WESTFIELD — A special permit and site plan for the construction of three new hangars at Westfield Barnes Airport was reviewed on Nov. 16 and then continued by the Planning Board until its meeting on Dec. 22.
Alex Colby of Exit 3 Aviation and surveyor Mark Reed from Heritage Land Surveying and Engineering said they are proposing to build three aircraft hangars on 2.39 acres at the airport, and just signed a 30-year land lease with the city and the airport in June. The hangars will be for storage of aircraft.
In June, the City Council approved a resolution from the Legislative and Ordinance Committee for lease of the airport property for the development of three aircraft hangars. L&O Chair William Onyski said at the time the resolution was needed any time an airport lease goes over 20 years, and in this case, the lease was for 20 years with two 10-year options to review.
Onyski said the Airport Commission had approved the proposal from Exit 3 Aviation to lease 2.39 acres with the intention to put up three hangars, two corporate-style hangars for business jets, and one smaller hangar. The lease was for $29,000 per year, with the price to be looked at and adjusted every three years.
At-large Councilor Dave Flaherty asked what the land is worth, and whether the land and buildings would be taxable. Onyski said the land value is based on an appraisal of airport land at 29 cents per square foot. He said the $3 to $4 million investment by the company will be taxable.

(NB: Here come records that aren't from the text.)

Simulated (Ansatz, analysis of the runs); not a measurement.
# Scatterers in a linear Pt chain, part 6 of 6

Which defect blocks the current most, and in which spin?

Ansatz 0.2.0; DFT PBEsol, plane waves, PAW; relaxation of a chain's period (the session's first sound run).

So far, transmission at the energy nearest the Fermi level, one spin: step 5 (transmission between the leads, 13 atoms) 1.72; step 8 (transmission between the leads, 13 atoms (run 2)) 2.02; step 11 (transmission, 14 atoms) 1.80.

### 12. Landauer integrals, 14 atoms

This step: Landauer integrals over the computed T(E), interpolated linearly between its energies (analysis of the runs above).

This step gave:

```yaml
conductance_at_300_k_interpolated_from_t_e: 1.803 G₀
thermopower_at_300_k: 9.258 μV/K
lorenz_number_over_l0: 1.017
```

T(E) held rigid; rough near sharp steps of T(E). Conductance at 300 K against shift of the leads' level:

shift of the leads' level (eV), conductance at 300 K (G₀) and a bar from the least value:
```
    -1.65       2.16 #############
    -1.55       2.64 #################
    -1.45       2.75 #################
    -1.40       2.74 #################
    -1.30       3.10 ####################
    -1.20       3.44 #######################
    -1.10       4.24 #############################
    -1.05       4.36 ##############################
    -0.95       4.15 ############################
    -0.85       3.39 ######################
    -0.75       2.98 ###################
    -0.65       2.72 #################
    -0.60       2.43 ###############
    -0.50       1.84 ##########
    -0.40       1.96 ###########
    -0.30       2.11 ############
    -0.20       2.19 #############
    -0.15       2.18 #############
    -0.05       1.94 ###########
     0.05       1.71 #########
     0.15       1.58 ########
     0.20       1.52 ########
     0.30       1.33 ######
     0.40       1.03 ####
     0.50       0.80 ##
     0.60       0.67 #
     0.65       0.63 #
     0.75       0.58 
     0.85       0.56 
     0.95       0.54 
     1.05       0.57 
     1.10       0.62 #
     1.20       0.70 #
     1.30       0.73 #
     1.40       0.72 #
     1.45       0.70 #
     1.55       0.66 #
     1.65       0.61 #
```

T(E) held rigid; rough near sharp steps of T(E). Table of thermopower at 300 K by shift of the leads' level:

Last week, the Planning Board focused on the plan and its purpose. The project involves the construction of three airplane hangar buildings, a paved parking area with 17 parking spaces and paved airplane travel way. The parking area will be in front of the leased parcel along Airport Road. According to plans on file with the city, the hangars will by 129 by 92 feet, 139 by 67 feet, and 235 by 45 feet.
Colby said the buildings themselves will be steel buildings with four-inch slip blocks on the exterior and a rubber roof over steel and insulation.
In response to a question, Colby said the largest plane to be housed in the hangar would be a 40-foot six-person private jet, a Citation Mustang. He said the hangars are not large enough to fit a large corporate jet. Altogether a combination of 15 jets and propeller planes will be stored in the three hangars.
The hangars will have access directly from Airport Road, and won’t go through any existing gates, but will have their own gates.
Planning Board Chair William Carellas then opened the hearing to the public, and at-large Councilor Kristen Mello asked questions that she had been asked to hold for the Planning Board during the discussion of the lease.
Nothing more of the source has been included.